How to Develop (and Maintain) Your Brand’s Tone of Voice

Building Relationships / February 11, 2021 / Admin

When it comes to the practical parts of life, the technology we choose, the car we drive, the stuff we need, customers don’t have time for problems. They want brands they can rely on.

One way of communicating reliance is by expressing consistency in your brand’s tone of voice. With that in mind here are a few easy-to-implement methods to develop and maintain your brand’s tone throughout all of your marketing channels.

Speech bubbles saying: "hello, hi, hey"

Who are you targeting?

Before we can develop a tone of voice, we need to understand who we’re writing for. To do that, you need to create a buyer persona.

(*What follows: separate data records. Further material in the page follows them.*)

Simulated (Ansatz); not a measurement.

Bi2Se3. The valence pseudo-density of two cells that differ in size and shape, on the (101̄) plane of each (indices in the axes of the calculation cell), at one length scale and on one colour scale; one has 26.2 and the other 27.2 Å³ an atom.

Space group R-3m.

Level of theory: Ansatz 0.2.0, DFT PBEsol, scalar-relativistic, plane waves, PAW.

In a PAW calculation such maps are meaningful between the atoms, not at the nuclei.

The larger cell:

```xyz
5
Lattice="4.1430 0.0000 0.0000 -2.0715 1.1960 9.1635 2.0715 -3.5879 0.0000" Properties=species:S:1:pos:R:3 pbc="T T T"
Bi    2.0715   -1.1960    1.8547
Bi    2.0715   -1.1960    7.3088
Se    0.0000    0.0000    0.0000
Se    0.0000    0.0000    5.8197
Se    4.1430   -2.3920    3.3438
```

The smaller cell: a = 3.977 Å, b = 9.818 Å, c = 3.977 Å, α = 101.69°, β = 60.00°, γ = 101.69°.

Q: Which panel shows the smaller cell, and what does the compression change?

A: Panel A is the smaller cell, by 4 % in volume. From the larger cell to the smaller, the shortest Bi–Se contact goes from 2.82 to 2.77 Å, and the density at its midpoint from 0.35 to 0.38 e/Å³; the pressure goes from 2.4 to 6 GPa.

Buyer personas contain obvious demographic information like gender, age, disposable income, location, etc, but the best buyer personas also delve a little deeper. For example, you can:

  • Use Hootsuite to find out which social media channels your buyers mainly use
  • Use Buzzsumo to see what demographics your competitors are targeting and use their data
  • Identify relevant pain points they deal with
  • Identify their short term and long term goals

And that is just the tip of the iceberg. Creating a buyer persona is a subject worthy of an entire series of blog posts, we can’t cover it properly here – check out Hubspot’s aptly titled “how to create a buyer persona” guide for more info.

Bonus Tip: Put it in writing.

Don’t just rely on meetings and notes to remember this stuff, create a buyer persona document with the final results. They should be written as if you are talking about a person. 

These documents are handy for tasks that require you to outsource. For example, they’re extremely useful when hiring freelance writers. They allow the writer to get up to speed on who you’re targeting effectively and efficiently, and most importantly, without ambiguity.

Create your tone

When you have figured out who your target audience is it’s time to start creating your tone of voice document. 

A good way of thinking about this task is to create a fictional person in your mind. Their one goal in life is to be best friends with the person you created in your buyer persona research. Ask questions like

  • What kind of language would this person use? 
  • What kind of vibe would they have? 
  • Would they enjoy sarcasm and witty remarks?
  • Are they quirky or stern?
  • How much humour would they find appropriate? 

Write the answers down.

Go to the places your target audience hangs out online (this info should be in your buyer persona) and see how they talk to each other. 

  • What kind of language are prominent industry bloggers and influencers using? 
  • What kind of communication is happening in the comments section? 
  • Are there any slang terms you should be using in your messaging?

With this information, you can then create a brand voice list that explains what you should be aiming for, how to do it, and more importantly how not to do it. For example:

We are humorous

  • Do use puns
  • Do use topical jokes
  • Don’t be scared of being cheesy
  • Do not be edgy
  • Do not be political

Think of between 3 and 6 lists like this for your brand and compile them into a tone of voice document which will be used to guide your content and marketing teams going forward. 

Deploy and maintain

Now the real work begins. Assign a team member the task of reviewing all of the content on your website and all of your other marketing materials. Here, we are asking ourselves: “Does our content reflect our tone of voice? If not, why not?”. 

By doing this you can create a list of all content that needs to be edited and ensure your messaging is appropriately voiced. If you have a large amount of content, it’s a good idea to rank materials in terms of importance (i.e how prominent they are).

Then all you need to do is ensure all future content creation is guided by your brand’s tone of voice document, and you’re done. The document should become a “great filter” that all of your marketing materials need to pass through before they are published. Insert it into your content workflow to ensure all of your messaging is on-brand from now on.

And you’re done!

Congratulations, you now have a well-defined tone of voice, and an actionable and most importantly, repeatable way of implementing it across all of your various marketing channels. 

You’re now continuously consistent messaging will work wonders for you in terms of increasing your brand’s perceived reliability. Your stronger, more uniform brand identity should also help you stand out from the crowd and separate you from the competition.